The city has confirmed it will pay a multimillion dollar settlement for lawsuits stemming from the 2004 Republican National Convention, in which 1,800 protesters, journalists, observers and bystanders were notoriously arrested en masse by the NYPD.
According to a joint statement from the city's Law Department officials and plaintiffs, "Nearly all of the remaining plaintiffs and the City of New York have agreed to settle outstanding claims arising out of events surrounding the 2004 Republican National Convention," marking the end of years of drawn-out litigation. The city will pay close to up to $18 million in damages, with up to $10.3 million going to the plaintiffs; the average plaintiff will receive about $6,400; last month, the city said it had already spent $16 million on its own lawyers’ fees and expenses.
Both the city and the NYCLU, which went to battle for the protestors, seem to see the payout as a win for their respective sides. City lawyers argue that they "achieved substantial legal victories" during the protracted litigation, including "affirming police officers’ authority to make large group arrests in demonstration settings" and blocking the release of NYPD surveillance records of individuals in the months leading up to the RNC. The City says it chose to settle due to "fact-specific disputes" over the arrests; in 2012, a federal judge ruled a mass arrest of nearly 200 people at the World Trade Center was illegal, and rejected the city's claim of permissibility regarding another mass arrest of nearly 400 people at East 16th Street. According to a city Law Department press release:
At this stage of this long-running litigation, now that the plaintiffs' systemic challenges to the NYPD's policing efforts have been rejected, it makes sense to resolve plaintiffs' fact-specific disputes about the 16th Street location and dozens of other locations. The settlement will also resolve additional claims regarding post-arrest detainment of both individual and class-action plaintiffs. While the City continues to dispute these claims, resolving them now significantly reduces the City’s potential exposure.

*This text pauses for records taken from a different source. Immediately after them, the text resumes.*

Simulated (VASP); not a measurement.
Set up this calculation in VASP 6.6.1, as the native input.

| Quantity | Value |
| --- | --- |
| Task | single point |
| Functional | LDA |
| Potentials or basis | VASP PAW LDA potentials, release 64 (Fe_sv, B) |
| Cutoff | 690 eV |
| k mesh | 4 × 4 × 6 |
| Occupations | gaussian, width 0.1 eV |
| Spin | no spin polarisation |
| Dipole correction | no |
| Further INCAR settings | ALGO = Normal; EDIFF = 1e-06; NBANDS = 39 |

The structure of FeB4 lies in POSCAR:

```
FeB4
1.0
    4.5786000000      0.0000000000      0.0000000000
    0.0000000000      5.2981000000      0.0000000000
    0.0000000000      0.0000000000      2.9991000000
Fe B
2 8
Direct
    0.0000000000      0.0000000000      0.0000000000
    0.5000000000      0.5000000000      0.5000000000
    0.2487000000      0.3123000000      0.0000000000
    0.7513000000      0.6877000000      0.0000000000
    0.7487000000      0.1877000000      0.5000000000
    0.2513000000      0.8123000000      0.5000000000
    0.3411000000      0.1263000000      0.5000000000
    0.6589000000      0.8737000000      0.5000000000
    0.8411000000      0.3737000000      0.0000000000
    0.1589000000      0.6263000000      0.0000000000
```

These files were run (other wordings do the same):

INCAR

The NYCLU, meanwhile, notes that the settlement is the largest protest settlement in history, making it a major victory. "No lawful protester should ever be treated like a criminal in New York City, or anywhere else in the United States,” NYCLU Executive Director Donna Lieberman said in a statement. “This historic settlement must serve as a reminder to New York City and government across the country that the right to protest is a fundamental pillar of a fair and functioning democracy. And it is the role of government and law enforcement to not only tolerate protest, but protect and defend it.”
Not only have hundreds of protestors claimed unlawful arrest, many of them were detained for over 24 hours for processing in a filthy constructed detention center at a pier formerly used as a bus depot, and not issued standard summonses and desk appearance tickets. The federal judge who ruled against the mass arrests in 2012 did not, however, take issue with the NYPD's post-arrest handling and detention of the protestors. An NYCLU report [pdf] from 2005 notes that many believe the NYPD was intentionally arresting and detaining protestors "to keep them from participating in demonstrations taking place while the President was in the city." The NYPD denies those claims.